Man stands trial for rape in Australian Parliament House

CANBERRA, Australia (AP) — A judge reminded potential jurors of the importance of impartiality Tuesday at the rape trial of a former Australian government staffer.

Chief Justice Lucy McCallum described the case being heard in the Australian capital, Canberra, as a “cause celebre” due to its high profile.

Bruce Lehrmann is charged with raping fellow staffer Brittany Higgins in the then-Defense Industry Minister Linda Reynolds’ office in Parliament House in March 2019.

“It is a fundamental requirement that a person accused of a serious criminal offence be tried by an impartial jury,” McCallum told potential jurors.

“I’m asking you to consider your own state of mind (with) the issues that will arise in this case and honestly consider if you can be impartial ... and give a true verdict according to the evidence,” she added.

A panel of 16 jurors including four reserves were selected for a trial that is expected to run for between four and six weeks.

Higgins’ allegation and complaints of a lack of support from within the former conservative government ranks provoked nationwide protests about the treatment of women in politics and prompted former Prime Minister Scott Morrison to offer an apology.

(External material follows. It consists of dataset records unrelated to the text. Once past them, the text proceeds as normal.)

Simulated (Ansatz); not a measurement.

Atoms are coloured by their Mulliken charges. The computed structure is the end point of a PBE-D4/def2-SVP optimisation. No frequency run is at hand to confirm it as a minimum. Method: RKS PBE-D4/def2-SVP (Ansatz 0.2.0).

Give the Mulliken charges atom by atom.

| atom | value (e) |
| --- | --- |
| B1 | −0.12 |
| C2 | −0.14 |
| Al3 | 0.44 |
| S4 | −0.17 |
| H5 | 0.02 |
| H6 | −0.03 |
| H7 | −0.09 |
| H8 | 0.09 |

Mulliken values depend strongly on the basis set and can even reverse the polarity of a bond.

Reynolds has been named as a witness in the trial, along with former ministers Michaelia Cash and Steven Ciobo.

Lehrmann has pleaded not guilty to sexual intercourse without consent and faces a potential maximum sentence of 12 years in prison if convicted.

The Associated Press does not usually identify alleged victims of sexual assault, but Higgins has chosen to identify herself in the media.

Morrison's government lost power at May elections after nine years in office.